And by the way, I'm afraid we really need to somehow address PR 45934 before we attempt to fold more O_T_Rs coming from constructors/destructors.
I've just confirmed that main of the testcase from the initial bug description is optimized to nothing even by just the early optimizers on trunk. My dynamic-type change detection patches postpone that a little bit, unfortunately (and inevitably) but the final result is the same. I believe we have testcases already for this. As far as the testcase from comment #5 is concerned, that is quite another matter because the object is dynamically allocated there. If the constructor is inlined, we may do this with improved folding of O_T_R according to its first parameter. If it is not, we would need to be able to track the object interprocedurally to verify nothing bad happens to it (like a call to a destructor followed by a call to placement new). And of course we would have to solve the "operator new is not malloc" problem.

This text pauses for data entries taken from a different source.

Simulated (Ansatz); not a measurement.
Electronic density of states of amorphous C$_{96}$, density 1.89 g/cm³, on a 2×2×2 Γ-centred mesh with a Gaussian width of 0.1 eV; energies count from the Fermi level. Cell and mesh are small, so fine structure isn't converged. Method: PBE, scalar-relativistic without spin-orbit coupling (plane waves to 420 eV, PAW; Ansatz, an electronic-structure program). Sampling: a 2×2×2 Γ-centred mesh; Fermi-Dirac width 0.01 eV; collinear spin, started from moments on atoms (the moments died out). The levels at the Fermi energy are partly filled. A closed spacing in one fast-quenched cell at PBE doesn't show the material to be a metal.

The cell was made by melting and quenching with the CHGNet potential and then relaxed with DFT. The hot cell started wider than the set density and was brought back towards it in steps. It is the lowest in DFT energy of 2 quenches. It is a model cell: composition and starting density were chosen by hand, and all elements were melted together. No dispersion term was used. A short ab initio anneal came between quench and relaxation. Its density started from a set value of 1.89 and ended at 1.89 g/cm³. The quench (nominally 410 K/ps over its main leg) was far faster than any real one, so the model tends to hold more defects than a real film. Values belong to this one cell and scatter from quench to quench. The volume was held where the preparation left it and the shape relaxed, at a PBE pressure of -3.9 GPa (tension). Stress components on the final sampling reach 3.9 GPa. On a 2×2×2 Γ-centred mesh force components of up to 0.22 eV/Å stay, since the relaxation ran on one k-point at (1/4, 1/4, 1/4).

OK, main() code seems to optimize out that is an imrovement. Is it optimized away with your patch pre-IPA too? Derived() is also devirtualizable: Derived::Derived() (struct Derived * const this) { int (*__vtbl_ptr_type) (void) * D.2237; int (*__vtbl_ptr_type) (void) D.2236; struct Base * D.2215; <bb 2>: D.2215_2 = &this_1(D)->D.2115; D.2215_2->_vptr.Base = &_ZTV4Base[2]; this_1(D)->D.2115._vptr.Base = &_ZTV7Derived[2]; D.2215_3 = &this_1(D)->D.2115; D.2237_9 = D.2215_3->_vptr.Base; D.2236_10 = MEM[(int (*__vtbl_ptr_type) (void) *)D.2237_9 + 16B]; OBJ_TYPE_REF(D.2236_10;D.2215_3->2) (D.2215_3); We fail to devirtualize pre-IPA. After IPA we compile into: <bb 2>: MEM[(struct Base *)this_1(D)]._vptr.Base = &_ZTV4Base[2]; this_1(D)->D.2115._vptr.Base = &_ZTV7Derived[2]; D.2215_3 = &this_1(D)->D.2115; D.2236_10 = (int (*__vtbl_ptr_type) (void)) f; a type mismatch?
Eh, wanted to paste: D.2236_10 = (int (*__vtbl_ptr_type) (void)) f; OBJ_TYPE_REF(D.2236_10;D.2215_3->2) (D.2215_3); I told ccp should IMO optimize it, but doesn't. I guess it is because VRP1 works out the constant but then it doesn't know about OBJ_TYPE_REF folding.
I believe Richi's comment #14 in PR 46076 applies here as well.
No, this is different, since OBJ_TYPE_REF is sitting here and it imply type conversion in the way we implement it right now. There is no type mismatch in between the original address and the call argument, just the intermediate pointer is of wrong type. VRP should do the same as CCP, see the code I added into CCP.
... but obviously the problem still is that we don't devirtualize this early enough for inlining. The low level code should be able to do so if FRE+CCP was added as early pass or FRE was also extended to fold the OBJ_TYEP_REF calls away and added as early pass. Now when Richi fixed it, it should even be possible. However, can't this be also handled by type based code?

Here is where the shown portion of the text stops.